Above: “The Thinker” by Auguste Rodin (1840-1917).
The look on my students’ faces was rewarding; it told me I had done my job. It was the final section of the day, and we were discussing skeptical hypotheses. It was their first foray into modern epistemology, and at first they were incredulous.
“Sure,” they thought, “perhaps it is (strictly speaking) possible that I am dreaming, or that I was created five minutes ago with a fake memory, or that I am a brain-in-a-vat, so that I don’t really know all the things I think I know. So what? We have no reason to believe that those scenarios are really true; and they are absurd anyway. Who would be fool enough to talk about them, aside from a philosophy teacher?”
Yet a series of questioning led them to the view that, not only are the hypotheses possible, but there is no way—at any rate no obvious way—to rule them out. Our experience and perceptions, among other things, would be exactly as they are if any of the possibilities were actual.
The students then seemed convinced that something like the following might well be true:
I don’t know that I am not a brain-in-a-vat.
I wrote that proposition down, as numbered, in the middle of the board. But the incredulity remained, almost unabated. The implications were not yet appreciated. Then I wrote upon the board, below the previous proposition, a premiss that made the difference:
If I know that I have hands, then I know that I am not a brain-in-a-vat.
I proceeded to write the number three at the bottom, followed by ‘therefore,’ and that’s when I saw it. Before the conclusion was stated, before the consequence was fully drawn out, something clicked. It was a subtle smile, but one of wonder, curiosity, and surprise. Jack, a computer science major, sat back in his chair and nodded with a grin. “What am I about to write?” I asked him. He replied correctly:
Therefore, I don’t know that I have hands.
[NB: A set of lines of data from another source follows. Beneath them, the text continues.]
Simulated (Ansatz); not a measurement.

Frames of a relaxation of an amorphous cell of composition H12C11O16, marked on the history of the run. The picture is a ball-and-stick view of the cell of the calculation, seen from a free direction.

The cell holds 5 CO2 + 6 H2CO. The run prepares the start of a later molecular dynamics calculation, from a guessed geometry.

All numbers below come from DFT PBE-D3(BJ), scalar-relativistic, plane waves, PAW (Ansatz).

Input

Everyone knew what it meant. I had talked about modus tollens and other argument forms. And I had already mentioned that the claim that I have hands is but one example of many mundane things we take ourselves to know. Knowledge, nearly all of it, seemed under threat.
You know that look if you are a teacher. It’s why you teach. It signals the light, as it were, coming on. But the important thing was not that the students had to worry about global skepticism. The important thing—the priceless thing—was that they were better able to understand the value of questions like whether knowledge requires certainty and how we are to understand a knowledge that does not. They felt the force of it all. Moreover, they learned that even seemingly innocent propositions can have big implications, and that they must follow the argument wherever it leads. And, if they don’t like where it leads, they must find where it went astray, or else accept the consequence.
The fact that I know I have hands should have had the weight of a counterfactual which serves to show the absurdity of the premise. If I thought I were a brain in a vat, then seeing all those other seemingly intelligent beings - including philosophy teachers - with whom I reason and argue (even about this thought experiment) evidently not in vats, shows me that the notion is absurd.